I’m not ashamed to tell the world: I attend YouTube International Culinary Academy. It’s tuition-free and convenient. All I have to do is take my laptop into the kitchen.
YouTube is a trove of cooking lessons, especially for folks interested in international cuisine. Experienced chefs and home cooks have established channels that explain techniques and ingredients for dishes from Nigeria to Tanzania and India to Trinidad to Scotland.
I’m sharing three of my favorite channels along with links to recipes and tips about finding unique ingredients or substitutions for them.
Miriam Kinunda says she started posting Tanzanian recipes as a hobby in 2004. Now, she has a website and a YouTube channel with more than 500,000 views.
She promotes a cuisine that has Persian, Indian and Arabic influences, but maintains its uniqueness. Take her video and recipe for East African chapati.

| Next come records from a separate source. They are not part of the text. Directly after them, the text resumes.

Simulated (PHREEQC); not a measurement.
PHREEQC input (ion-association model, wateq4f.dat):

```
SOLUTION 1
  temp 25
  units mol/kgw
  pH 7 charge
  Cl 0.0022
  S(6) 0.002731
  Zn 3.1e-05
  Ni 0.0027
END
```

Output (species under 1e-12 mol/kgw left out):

Kinunda’s posters take their chapati quite seriously; many of them pointed out the bread is supposed to be made from flour and water. Maybe in India, Kinunda says, but not in countries like Tanzania, Burundi, Malawi and Somalia.
“In East Africa, we use oil,” she says in the YouTube video. We borrowed this version of chapati from India and then we changed it.”
I followed Kinunda’s directions with one exception. I combined all-purpose wheat flour and self-rising flour because I’m transitioning to whole grains and wanted to use my bleached flour. I kneaded the dough 100 times and got a nice smooth ball of dough. But the trick is rolling the bread thin and cooking it on a hot, dry surface. Kinunda’s water test works well. When the griddle is hot, the chapati only needs a minute per side to cook.
Although Chris De La Rosa, of Hamilton, Ontario in Canada is not a professional chef, he’s clearly a knowledgeable cook. He launched his YouTube channel, and a companion website, to document and promote the cuisine of his homeland, Trinidad and Tobago.
“I hated the fact that our cuisine is not as documented (cookbooks, etc.) as so many other cultures globally and that most people outside the Caribbean are deprived of the knowledge of hundreds of years of our cooking traditions,” he writes on his site.
This stewed chicken recipe takes about 45 minutes to make. Only a slow, snowy day, it warmed my kitchen and scented my house.
The recipe calls for a roux made of brown sugar instead of flour. I was skeptical at first, but the final result was well worth it.
Most ingredients are readily available, so I made only one substitution. I used recaito, or Puerto Rican green seasoning, instead of Worcestershire sauce, which I don’t care for. Chris also mentions using cilantro because he couldn’t find shado beni or culantro. I’ve found the herb at Asian stores, where it’s called ngo gai.
YouTube’s algorithms brought me this recipe. A written version is available on the companion website allnigerianrecipes.com. Apparently these batter-coated boiled eggs are a popular street snack in Nigeria; requests for recipes dot the web. I could see why: the sweet, spicy coating complements the taste of the boiled egg.
I followed directions on YouTube and on the website, but dough was so wet that I had to add about a half-cup flour when rolling it out. When I tried a second time, I added just enough liquid to make the dry ingredients hang together. Then I kneaded the dough about 100 times, covered it with a piece of foil and let it rest for about 10 minutes. I got a light, manageable dough I could roll out and wrap around the egg.
Once the egg is wrapped, the cooking goes very quickly if you have a deep fryer. If not, it can be tricky to cook the inside without burning the outside. Gauge the temperature with a candy thermometer or this old-fashioned technique. Place a one-inch square of bread in the oil. If it browns in 60 seconds, the oil is ready.